01/01/2012 : Happy New Year!

I always reckon that a good way to start the New Year is booze less and get out birding early - that's my point of view. My children say that it's due to advancing years - I hate know-it-all children, especially if they're mine. At least I've not got a hangover so I guess I'm one up one them (had them in my time tho' - beauties - I'm not that pure!).
All that apart, I was going in over the bridge just as the sun was rising and a cold wind blowing down from the sierra, a lazy one, the type that goes through and not round you. I'd already ticked the first birds of the year when I took the dog out while it was still dark at 07.30 - a Blackbird and Black Redstart virtually simultaneously - and the list rapidly grew as I wanted to be home by 11.15 for my annual dose of culture from Vienna. Chiffs and Black Redstarts and Robins, a squadron of Cormorants overhead flying upstream while a pair of a Mallards dabbled in the river, a nice male Greenfinch followed by some Serins and then Goldfinches as I walked across to the eastern arm of the river and then down towards the sea, stopping at the first hide overlooking laguna de la Casilla on which a pair of Pochards were unsuccessfully competing with a Cormorant fishing convention, all other ducks having pushed off as there was no way that they could compete with 90+ big black things.
Going down towards the second hide there was next to nothing except a pair of miserable-looking Stilts so it was onward towards the río Viejo and, at last, some waders. 4 more Stilts, a couple each of Redshanks and Dunlins, a single Ringed Plover. I heard and saw occasional Skylarks, always niceto see but there was something even nicer in sight, and even though the following may appear to be a digression, it is not. As Gabriel Heatter was wont to say at the beginning of his wireless broadcasts (that'll give you a clue, the rest you can look up in Google), 'There's good news tonight.'

Regular readers will know that I have been constant critic of the lack of management within the reserve and I have, in this past year, written twice about the state of the reserve and the needs as I saw them (the second was a repeat and copied to Medio Ambiente in Sevilla) without receiving any reply until this past week. But, as I neared the wider part of the río Viejo it was obvious that there had been a cleaning out and even better, just to the right against the beach behind the wire fencing, they have cleared the scrub and sticks and made it much better for Kentish Plovers, a species which prefers sandy, open spaces, and the vegetation and sticks and branches gave too much cover to predators (rodents and snakes).

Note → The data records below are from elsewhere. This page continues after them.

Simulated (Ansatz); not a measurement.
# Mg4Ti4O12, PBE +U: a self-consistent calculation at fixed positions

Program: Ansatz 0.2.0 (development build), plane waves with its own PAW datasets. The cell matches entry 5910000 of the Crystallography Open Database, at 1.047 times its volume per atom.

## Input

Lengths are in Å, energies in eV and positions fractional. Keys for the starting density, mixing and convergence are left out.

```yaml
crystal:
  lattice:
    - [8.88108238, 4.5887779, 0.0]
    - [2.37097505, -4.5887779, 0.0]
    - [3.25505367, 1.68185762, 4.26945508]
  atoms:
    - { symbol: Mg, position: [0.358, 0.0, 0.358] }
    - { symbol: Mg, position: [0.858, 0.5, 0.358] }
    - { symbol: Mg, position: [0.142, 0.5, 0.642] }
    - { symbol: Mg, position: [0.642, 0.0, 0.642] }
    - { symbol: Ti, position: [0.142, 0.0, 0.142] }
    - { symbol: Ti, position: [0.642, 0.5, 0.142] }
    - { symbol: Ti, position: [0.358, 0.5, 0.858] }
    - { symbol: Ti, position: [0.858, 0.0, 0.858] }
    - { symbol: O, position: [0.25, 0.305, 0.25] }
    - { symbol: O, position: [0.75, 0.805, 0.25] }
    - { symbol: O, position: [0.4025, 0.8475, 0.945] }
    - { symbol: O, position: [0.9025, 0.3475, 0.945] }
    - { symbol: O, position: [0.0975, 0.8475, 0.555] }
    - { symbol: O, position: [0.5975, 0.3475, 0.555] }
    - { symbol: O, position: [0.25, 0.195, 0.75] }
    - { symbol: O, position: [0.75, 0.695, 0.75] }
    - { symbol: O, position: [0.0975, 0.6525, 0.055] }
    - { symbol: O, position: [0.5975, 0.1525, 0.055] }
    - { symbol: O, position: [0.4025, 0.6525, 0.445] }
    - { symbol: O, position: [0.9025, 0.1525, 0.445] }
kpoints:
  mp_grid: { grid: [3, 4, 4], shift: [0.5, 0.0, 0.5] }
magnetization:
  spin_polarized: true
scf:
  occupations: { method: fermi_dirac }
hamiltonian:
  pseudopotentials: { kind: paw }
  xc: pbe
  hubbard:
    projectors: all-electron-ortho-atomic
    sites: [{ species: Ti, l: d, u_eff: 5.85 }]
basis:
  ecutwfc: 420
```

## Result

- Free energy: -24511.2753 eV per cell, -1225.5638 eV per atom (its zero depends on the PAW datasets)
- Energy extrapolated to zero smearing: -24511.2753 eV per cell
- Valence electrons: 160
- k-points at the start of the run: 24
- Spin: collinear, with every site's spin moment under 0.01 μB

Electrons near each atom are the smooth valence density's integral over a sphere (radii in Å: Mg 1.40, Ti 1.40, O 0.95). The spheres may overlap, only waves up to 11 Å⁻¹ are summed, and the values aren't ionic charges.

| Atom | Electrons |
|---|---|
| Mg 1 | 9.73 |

In all, at least a third of the length has between that point and the track in from the beach to the laguna Grande has been cleared and one can only hope that more will be cleared. Indeed 2 male Kentish Plovers were already on the cleared area, one in beautiful plumage with his little cinnamon cap, and there were some finches and Skylarks also. There is a whole list of things in the letter and hope to get permission to publish a resumé in a forthcoming blog but at least something has been done and, if the reply I received is to be believed, more will be done, albeit by volunteers.

Now back to the birds. I walked - perhaps staggered might be a better verb - along the edge of the fence and entered by the track to the laguna Grande. It was there that the White-headed Ducks, Teal - the pretty little males obviously feeling the flush of hormones in their systems although the females appeared to have communal headaches, a few Shovelers and the usual Mallards had taken refuge and were sharing the water space with both Little and Black-necked Grebes. A smashing male Marsh Harrier flew over the far side, too distant photograph but nice through the scope, and I later saw a female.

A single Booted Eagle sat on a branch on the tree remains on the far island and on the way out I was to see another which was eminently suitable for photography if only it would stay still. This winter there appear to be few Booted Eagles which is very probably a reflection of the few prey species available, although one I saw when walking with the dog yesterday afternoon had its crop grotesquely full. There were only 2 Kestrels today, one male calling very loudly for a long time as he circled high above the reserve, presumably staking out his territory.

There were remarkably few Little Egrets and Grey Herons, they must have been away up river feeding. More Robins, at one time 3 in view at once and more Black Redstarts as I walked around to the laguna Escondida which has the huge disadvantages of giving you the freezing wind from the sierra directly in the face in the winter and burning the skin off your back in the summer.

However, there was the bird I wanted to see, a Purple Boghen at the far end, busy feeding with one large red foot clamped round a root on which it was pulling furiously, white rear end stuck in the air, while a Moorhen chugged across amongst the Coots. So it was out and homewards to be in time for the concert from Vienna, but not before photographing the photogenic Booted Eagle.

Total 51 spp., not a bad start to the year and tomorrow down to La Janda!